23 Decomposing High-frequency Time Series
In this chapter, we will work with ultra-high-frequency trading data that consists of time series measured with nanosecond precision. Our task is to decompose stock price into temporary and permanent components using state-space modeling.
In the next chapter, we will link the temporary and permanent stock price components with tweets to generate the two outcome variables, temporary and permanent stock price impact of firm-generated content on Twitter.
23.1 Temporary and permanent price impacts
Price impact is defined as the impact on the variance of stock price.
A firm’s stock price reflects information relevant to the value of a firm, but is also distorted by noise. Estimating the proportion of stock price driven by information (permanent component) and the proportion driven by noise (temporary component) is a critical aspect of this analysis.
Temporary price impacts are short-term impacts that result in momentary changes in the price of a stock before it returns to its pre-FGC value. Temporary price impacts are often the result of uninformed trader activity.
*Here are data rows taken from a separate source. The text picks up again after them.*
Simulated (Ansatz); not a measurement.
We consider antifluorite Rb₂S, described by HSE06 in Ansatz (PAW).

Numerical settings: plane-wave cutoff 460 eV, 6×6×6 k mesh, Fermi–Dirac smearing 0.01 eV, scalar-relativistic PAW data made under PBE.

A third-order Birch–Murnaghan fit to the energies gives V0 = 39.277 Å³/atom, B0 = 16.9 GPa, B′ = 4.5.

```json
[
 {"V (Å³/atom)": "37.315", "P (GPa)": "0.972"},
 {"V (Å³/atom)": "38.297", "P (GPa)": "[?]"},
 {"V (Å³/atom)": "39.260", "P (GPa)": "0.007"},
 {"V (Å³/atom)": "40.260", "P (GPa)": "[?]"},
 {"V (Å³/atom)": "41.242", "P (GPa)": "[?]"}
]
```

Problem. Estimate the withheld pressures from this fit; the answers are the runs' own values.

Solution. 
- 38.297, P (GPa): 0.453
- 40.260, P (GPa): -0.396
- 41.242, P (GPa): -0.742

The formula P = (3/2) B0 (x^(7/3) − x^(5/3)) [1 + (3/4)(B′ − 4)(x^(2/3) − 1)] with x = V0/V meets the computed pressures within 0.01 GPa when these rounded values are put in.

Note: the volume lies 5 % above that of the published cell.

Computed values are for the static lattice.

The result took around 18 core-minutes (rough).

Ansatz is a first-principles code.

These noises can include trading frictions due to low levels of liquidity, defined as the ability to trade large quantities of a firm’s stock quickly with little or no price impact, or the activity of traders who lack adequate information regarding the value of a stock, known as “uninformed traders”.
Permanent price impacts often result in the price attaining an enduring new value after an event (e.g., FGC). This occurs when the event provides information that updates informed investor/trader expectations related to a firm’s long-term performance.
A crucial element in such analysis is knowing the event time (i.e., timestamp), which refers to the time at which an event occurs, such as the FGC dissemination time. An event (e.g., firm-generated content on Twitter) can generate a permanent price impact and a temporary price impact.
This study estimates the permanent and temporary price impacts of FGC by first conducting a state-space decomposition of firm stock price into its permanent and temporary components and then linking the changes in these components to individual pieces of FGC (i.e., tweets).
23.2 State-space model
State-space modeling is commonly used for decomposition of price.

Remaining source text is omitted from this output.